Many years back, I bought an expensive android phone to discover that it did not support my native language. I have the necessary technical skills to add support for it, but because the phone was locked down (something enabled by permissive licenses but not the GPL), I couldn't fix the phone myself and ended up with a very expensive but useless brick.
Corporate interests rarely align completely with your own, and this small difference can be very damaging to your interests. The GPL, while not perfect, alleviates some of the damage caused by this misalignment by ensuring that users remain in a position to address it.
The problem is, in practice, the GPL doesn't assure as many rights to the user as it is claimed. The example of Android shows this clearly. While the base of Android is GPL and consequently freely available, nonetheless Google managed to mix it with enough proprietary parts, so that they could could block Huawai from selling their phones with Android. Of course, Huawai is able to build their own OS based on the open source parts of Android, but for all practical purposes it will be a separate OS.
You are not getting my point. The point was, that the ability of the GPL to enforce source sharing is limited. Where source sharing and redistribution are not desired, GPL licensed software just isn't used. Or used in a way that it does not affect the propriatary parts.
The whole argument of Stallman is that you don't give companies the choice to use permissively licensed software (by making it economically impossible for them to rewrite the entire body of free software).
I think "there isn't enough software under the GPL" is not a criticism of the GPL's effectiveness. If anything it supports the GPL as a method for ensuring user freedom.

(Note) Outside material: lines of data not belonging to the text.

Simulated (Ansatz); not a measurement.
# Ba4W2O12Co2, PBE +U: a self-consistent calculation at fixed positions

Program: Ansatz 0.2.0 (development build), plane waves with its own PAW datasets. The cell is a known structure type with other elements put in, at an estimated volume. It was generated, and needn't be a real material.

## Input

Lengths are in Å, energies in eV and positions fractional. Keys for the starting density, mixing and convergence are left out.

If the only open source software available to companies were GPLed software, they would not switch their product to GPL, but rather not use open source software. GPL isn't making companies share source which they don't want to share, they just avoid anything GPL. That is what I meant with the limited powers of GPL.
This isn't about not wanting to "give back" to the community, companies using permissive licensed software are contributing back. It is about that the GPL is incompatible with the business model of all companies which are licensing (selling) the software they produce.
Even your framing of your market space projects a sense of power.
GPL actually doesn't protect you from your fear. The AGPL does, but I don't know much that uses that.